First came the source indicating the Habs had no plans to extend their captain’s contract after it expires this coming season. Whether that source came from the Habs or not, the very fact that information leaked looked bad for the franchise, as it sucked away a ton of leverage from GM Marc Bergevin in potential trade talks. You never have to ask as much for something you know the other party is actively trying to give away.
Then came Tuesday’s awkward charity golf tournament, hosted by Pacioretty, which Bergevin and Canadiens owner Geoff Molson attended. Neither camp wanted to disclose much about any contract talks or lack thereof, but Pacioretty reiterated his love for the city.
“I have no control of that situation, but at the end of the day, you guys know how I feel about living here, and I do live here 12 months out of the year,” he told Sportsnet’s Eric Engels. “My kids start school tomorrow, and we’re really excited about that. But oftentimes I get asked about if it’s weird to be in this situation, but tons of people around the league are faced with this situation on a yearly basis. It’s just mine is so magnified because of where we are and who I am.”
Added Pacioretty’s agent Allan Walsh via Twitter:
“To be clear, while there have been many discussions over the last two months, there have been no negotiations on a new contract. Montreal has not made any offers to this date. Max has stated repeatedly that he loves Montreal and wants to sign a new contract with the Canadiens.”
Their beloved captain has no desire to leave, and it’s nakedly clear the Canadiens intend to send him out anyway. The franchise finds itself in a cringeworthy predicament entering training camp. Do you keep your captain that long, knowing his days are numbered? Do you try to trade him before then, knowing you’ve lost a significant leverage in negotiations?
It may seem like the best solution is the Band-Aid approach, and it would alleviate the social discomfort, but patience may be prudent for all parties. There’s a case to be made holding ‘Patches’ through to the 2019 trade deadline would be the best result for everyone. Allow me to make it:
1. Pacioretty can spend most of the season with his family. As he stated Tuesday, he lives in Montreal year round and his children are about to start school. A trade in the next few weeks would make life extremely complicated for the Pacioretty family. Do his kids uproot and move with him to his new city? What happens if a trade does not involve signing an extension and he has no idea if he’ll be spending more than one season with his new team? It’s entirely possible Pacioretty would have to leave his family in Montreal for the year, which, judging by how lovingly he speaks about his kids, sounds like it would be difficult for the whole family and might even distract Pacioretty on the ice.
A late-winter trade at the deadline, however, is a different story. He could leave his family for a couple months as a rental and not have to make any decisions about moving until the summer, especially since he’d then become a UFA and have his pick of destinations.

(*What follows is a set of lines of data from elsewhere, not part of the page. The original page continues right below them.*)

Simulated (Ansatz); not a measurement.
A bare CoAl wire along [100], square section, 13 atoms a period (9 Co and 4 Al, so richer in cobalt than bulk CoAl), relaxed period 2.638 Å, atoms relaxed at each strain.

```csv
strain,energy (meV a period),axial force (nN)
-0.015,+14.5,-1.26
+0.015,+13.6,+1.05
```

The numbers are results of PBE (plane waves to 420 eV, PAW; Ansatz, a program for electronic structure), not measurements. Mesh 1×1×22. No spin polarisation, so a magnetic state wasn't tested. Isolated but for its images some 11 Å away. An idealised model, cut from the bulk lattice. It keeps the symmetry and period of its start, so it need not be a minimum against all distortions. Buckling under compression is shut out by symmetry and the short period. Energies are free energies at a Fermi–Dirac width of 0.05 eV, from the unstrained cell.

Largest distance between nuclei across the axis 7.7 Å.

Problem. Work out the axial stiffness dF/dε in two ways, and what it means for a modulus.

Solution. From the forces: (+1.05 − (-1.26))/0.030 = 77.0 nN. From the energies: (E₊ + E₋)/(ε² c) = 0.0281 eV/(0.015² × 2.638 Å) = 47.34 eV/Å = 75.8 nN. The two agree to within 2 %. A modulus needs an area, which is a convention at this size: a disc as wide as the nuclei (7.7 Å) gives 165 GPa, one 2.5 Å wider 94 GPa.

2. Pacioretty can up his UFA dollar value
Pacioretty was one of the NHL’s most consistent goal scorers from 2011-12 to 2016-17. Over that six-season stretch, he averaged 35 goals per 82 games. Only Alex Ovechkin, Steven Stamkos and Joe Pavelski scored more goals during that period. Pacioretty’s 2017-18 production was thus highly disappointing. He managed a paltry 17 goals and 37 points in 64 games.
Luckily, Pacioretty is still just 29. He has plenty of good seasons left and should be a strong bet to rebound. It would be a shock if he didn’t at least climb back to the 25-goal mark. And Pacioretty needs to do so. He was a tremendous bargain on his expiring six-year deal, carrying a cap hit of just $4.5 million, so his next contract needs to be his set-for-life pact. A year ago, he appeared on track for a monster payday, something in the $7-million AAV range. But what does a 17-goal man command on the open market? It’s crucial for Patches to have a big year.
So what does that have to do with getting traded at the deadline? Can’t he have a big year wherever he plays? Sure, but a pre-season trade makes the negotiating price awkward. The team acquiring him may demand that a contract extension be part of the deal. That’s why players with exactly one season left are the toughest to value in trade talks (read: Karlsson, Erik). They aren’t long-term acquisitions and they aren’t quite rentals, either. And if an acquiring team wants to extend Pacioretty now, they’ll be negotiating dollar figures for a 17-goal man. Financially, he’s best off being traded as a rental at the deadline so he makes it to the open market July 1 – ideally after a resurgent season.
3. Pacioretty can up his trade value for the Canadiens
This one’s a no-brainer. The Canadiens would be selling Pacioretty at his lowest value right now – or at least with the lowest possible demand. Yes, a full year of Pacioretty could be worth more than a rental version of Pacioretty, but it makes the return more complicated to negotiate (see point No. 2) than a rental. Also, if he returns to his previous production levels, he may attract more suitors later than the Habs have right now. How many teams already filled holes at left wing this off-season? The L.A. Kings signed Ilya Kovalchuk. The Buffalo Sabres traded for Jeff Skinner. The Florida Panthers landed Mike Hoffman. The Philadelphia Flyers signed James van Riemsdyk. Patrick Maroon went to St. Louis. The San Jose Sharks re-signed Evander Kane. The left winger market suddenly looks a bit dry. It would’ve been fertile had Bergevin moved Pacioretty at the draft, before so many teams addressed their needs.
Come the trade deadline, however, we could see an entirely new group of Pacioretty suitors depending on injuries and the standings. Teams might line up to get him in hopes of landing a Stanley Cup difference-maker. That would create a bidding war, driving his trade value higher than what it is right now.
Would it be a bit uncomfortable to have Pacioretty in Montreal’s dressing room for two thirds of a season? Maybe, but this is a guy voted by his teammates as the captain in 2015. They love him. They’ll go to war with him as long as he’s there. And, hey, if the Habs somehow surprise and end up competing for a playoff spot, they’ll be glad they still have Pacioretty for the stretch run.